Bug #86056 MySqlException (0x80004005): Reading from the stream has failed.
Submitted: 24 Apr 2017 14:32 Modified: 21 Jul 2017 11:24
Reporter: Natan Vivo Email Updates:
Status: Closed Impact on me:
None 
Category:Connector / NET Severity:S1 (Critical)
Version:6.9.9 OS:Microsoft Windows
Assigned to: CPU Architecture:Any
Tags: bug, exception, stream

[24 Apr 2017 14:32] Natan Vivo
Description:
When the server is under high load, it will start to throw EndOfStreamExceptions when trying to open connections. Bug https://bugs.mysql.com/bug.php?id=76597 reported this 3 years ago and has been marked as Can't repeat, probably because this cannot be repeated under normal conditions.

The exception thrown is:

MySql.Data.MySqlClient.MySqlException (0x80004005): Reading from the stream has failed. ---> System.IO.EndOfStreamException: Attempted to read past the end of the stream.
   at MySql.Data.MySqlClient.MySqlStream.ReadFully(Stream stream, Byte[] buffer, Int32 offset, Int32 count)
   at MySql.Data.MySqlClient.MySqlStream.LoadPacket()
   at MySql.Data.MySqlClient.MySqlStream.LoadPacket()
   at MySql.Data.MySqlClient.MySqlStream.ReadPacket()
   at MySql.Data.MySqlClient.Authentication.MySqlAuthenticationPlugin.ReadPacket()
   at MySql.Data.MySqlClient.Authentication.MySqlAuthenticationPlugin.AuthenticationFailed(Exception ex)
   at MySql.Data.MySqlClient.Authentication.MySqlAuthenticationPlugin.ReadPacket()
   at MySql.Data.MySqlClient.Authentication.MySqlAuthenticationPlugin.Authenticate(Boolean reset)
   at MySql.Data.MySqlClient.NativeDriver.Open()
   at MySql.Data.MySqlClient.Driver.Open()
   at MySql.Data.MySqlClient.Driver.Create(MySqlConnectionStringBuilder settings)
   at MySql.Data.MySqlClient.MySqlPool.CreateNewPooledConnection()
   at MySql.Data.MySqlClient.MySqlPool.GetPooledConnection()
   at MySql.Data.MySqlClient.MySqlPool.TryToGetDriver()
   at MySql.Data.MySqlClient.MySqlPool.GetConnection()
   at MySql.Data.MySqlClient.MySqlConnection.Open()

I'm having this errors in tens of thousands per hour on AWS at some points of the day. mostly on weekends.  After some investigation, I also believe this bug is time related. When the server is under heavy load or any other reason that can cause the process to be slower than normal (cloud environments are very susceptible to this due to multi-tenancy), and this error will popup, and very frequently.

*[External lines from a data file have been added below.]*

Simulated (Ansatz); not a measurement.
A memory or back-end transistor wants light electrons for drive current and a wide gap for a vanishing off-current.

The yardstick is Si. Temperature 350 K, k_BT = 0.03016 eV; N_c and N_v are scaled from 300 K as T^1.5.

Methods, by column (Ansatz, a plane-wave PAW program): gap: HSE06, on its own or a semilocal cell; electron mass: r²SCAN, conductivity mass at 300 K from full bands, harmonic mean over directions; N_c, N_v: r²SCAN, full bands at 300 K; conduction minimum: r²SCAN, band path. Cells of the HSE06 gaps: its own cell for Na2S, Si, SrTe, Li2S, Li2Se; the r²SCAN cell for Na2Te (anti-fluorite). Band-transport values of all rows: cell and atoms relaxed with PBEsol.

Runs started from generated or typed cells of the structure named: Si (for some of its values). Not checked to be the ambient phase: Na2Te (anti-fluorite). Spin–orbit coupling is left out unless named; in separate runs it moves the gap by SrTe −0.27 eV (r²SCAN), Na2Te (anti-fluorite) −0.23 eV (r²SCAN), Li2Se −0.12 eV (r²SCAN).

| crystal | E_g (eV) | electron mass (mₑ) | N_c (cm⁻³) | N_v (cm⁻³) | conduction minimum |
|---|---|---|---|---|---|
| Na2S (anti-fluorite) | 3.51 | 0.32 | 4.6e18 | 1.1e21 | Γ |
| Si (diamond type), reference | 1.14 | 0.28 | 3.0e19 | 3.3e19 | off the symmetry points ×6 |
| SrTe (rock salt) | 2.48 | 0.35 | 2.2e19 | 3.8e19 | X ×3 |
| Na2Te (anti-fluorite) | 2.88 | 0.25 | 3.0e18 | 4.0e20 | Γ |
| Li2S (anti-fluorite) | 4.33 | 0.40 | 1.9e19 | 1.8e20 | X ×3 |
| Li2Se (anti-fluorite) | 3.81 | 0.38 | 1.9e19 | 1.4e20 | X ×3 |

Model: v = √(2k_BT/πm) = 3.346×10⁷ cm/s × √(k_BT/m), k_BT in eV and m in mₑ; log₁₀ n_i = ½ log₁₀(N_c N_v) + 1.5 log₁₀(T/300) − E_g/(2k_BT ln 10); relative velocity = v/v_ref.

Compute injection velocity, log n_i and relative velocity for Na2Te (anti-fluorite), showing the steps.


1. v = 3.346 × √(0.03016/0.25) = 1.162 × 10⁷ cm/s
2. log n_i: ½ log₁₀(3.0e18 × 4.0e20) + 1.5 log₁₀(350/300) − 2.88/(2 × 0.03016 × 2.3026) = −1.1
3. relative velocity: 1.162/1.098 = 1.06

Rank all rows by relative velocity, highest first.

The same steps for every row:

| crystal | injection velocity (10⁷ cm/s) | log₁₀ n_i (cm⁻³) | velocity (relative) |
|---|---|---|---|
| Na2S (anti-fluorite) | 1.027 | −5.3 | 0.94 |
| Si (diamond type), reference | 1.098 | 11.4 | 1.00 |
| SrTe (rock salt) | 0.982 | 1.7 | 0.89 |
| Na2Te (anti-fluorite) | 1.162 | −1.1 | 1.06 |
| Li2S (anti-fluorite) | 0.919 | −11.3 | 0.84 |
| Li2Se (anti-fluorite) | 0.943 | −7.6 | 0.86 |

It seems to me the issue in MySqlStream (https://github.com/mysql/mysql-connector-net/blob/6.9/Source/MySql.Data/MySqlStream.cs#L17...):

    internal static void ReadFully(Stream stream, byte[] buffer, int offset, int count)
    {
      int numRead = 0;
      int numToRead = count;
      while (numToRead > 0)
      {
        int read = stream.Read(buffer, offset + numRead, numToRead);
        if (read == 0)
        {
          throw new EndOfStreamException();
        }
        numRead += read;
        numToRead -= read;
      }
    }

ReadFully takes a naive approach on what it means to read the stream to the end. If the buffer is not filled when the read happens, it assumes it reached the end of the stream, while the process is simply slow and the stream has not received data yet.

How to repeat:
In order to reporduce this, you need to introduce latency to the running process itself, not to the network. Trying to open many connections on a small (1Gb /1CPU) AWS VM over a long period (multiple days) will probably show this behavior.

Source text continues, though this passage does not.